The grants were awarded to Academy School District 20, Colorado Springs School District 11, Falcon School District 49 and Harrison School District 2.
Launched nationally by Kaiser Permanente in February 2013, Thriving Schools engages schools to practices that are healthy.
The four Colorado Springs districts are among 21 school districts in Colorado awarded grants from the Thriving Schools Initiative. To qualify for funding, each school district applied online and provided a strategy for getting staff and students active before, during and after school hours.
The funds granted Academy District 20 will pay for school health co-coordinators and for professional development to support schools. In addition, the grant will fund curriculum that promotes increased physical activity for students while at school.
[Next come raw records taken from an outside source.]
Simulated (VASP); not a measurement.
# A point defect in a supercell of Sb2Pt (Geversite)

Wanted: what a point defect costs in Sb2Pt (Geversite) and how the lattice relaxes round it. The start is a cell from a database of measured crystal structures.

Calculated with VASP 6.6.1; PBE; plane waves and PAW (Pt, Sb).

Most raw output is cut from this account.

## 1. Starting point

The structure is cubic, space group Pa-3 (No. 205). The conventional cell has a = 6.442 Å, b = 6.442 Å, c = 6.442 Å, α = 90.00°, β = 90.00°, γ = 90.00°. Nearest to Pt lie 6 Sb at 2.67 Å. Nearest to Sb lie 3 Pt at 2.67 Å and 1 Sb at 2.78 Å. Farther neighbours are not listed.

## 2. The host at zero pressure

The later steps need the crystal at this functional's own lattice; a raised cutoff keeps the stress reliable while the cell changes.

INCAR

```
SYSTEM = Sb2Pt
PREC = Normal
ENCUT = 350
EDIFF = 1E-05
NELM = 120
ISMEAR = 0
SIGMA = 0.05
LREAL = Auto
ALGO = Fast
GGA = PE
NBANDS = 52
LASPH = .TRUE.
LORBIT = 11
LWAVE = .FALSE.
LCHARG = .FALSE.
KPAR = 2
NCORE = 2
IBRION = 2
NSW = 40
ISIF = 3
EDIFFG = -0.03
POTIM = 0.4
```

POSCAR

“Kaiser Permanente’s grant will greatly enhance and expand the initiatives we have already begun in Academy District 20 to increase physical activity for our students,” Superintendent Mark Hatchell said.
District 11 will use the money for physical education classes and out-of-school activities for students in “underserved areas,” said a press release sent by Kaiser Permanente and the districts. Activities like lacrosse, club-level sports and specialized camps usually come with an extra cost for families, and often economically impacted families aren’t able to afford these opportunities.
“We will be giving many students who may not otherwise have this opportunity a chance to participate in more competitive programs. This will give these students experiences that will potentially benefit them for a lifetime,” said Dave Eichman, District 11 athletic director.
Falcon School District 49 selected Odyssey Elementary School, Evans International Elementary School and Falcon Elementary School of Technology for health and wellness projects.
At Harrison School District 2, the funding will be used to train staff, to purchase equipment to be used for active classroom learning, active recess time and after school programs geared toward physical activity.
“The link between healthy students, reduced absenteeism and stronger academic performance is well documented. Thriving Schools offers us a unique and targeted campaign to work collaboratively with Colorado schools to advance health and improve academic performance,” said Donna Lynne, Dr. PH., president of Kaiser Permanente Colorado.
Children who are physically active have higher test scores and improved attention in class, decreased absenteeism and improved behavior, decreased stress and improved mood, the press release said.
Kaiser Permanente currently delivers care to more than 90,000 school-age children and 30,000 teachers and staff who spend the majority of each day on a school campus.
Kaiser Permanente has supported Colorado schools and school districts for more than 25 years. The new program has reached almost 3 million Coloradans. Kaiser Permanente is also a founding funder and continued supporter of LiveWell Colorado’s school-based health initiatives.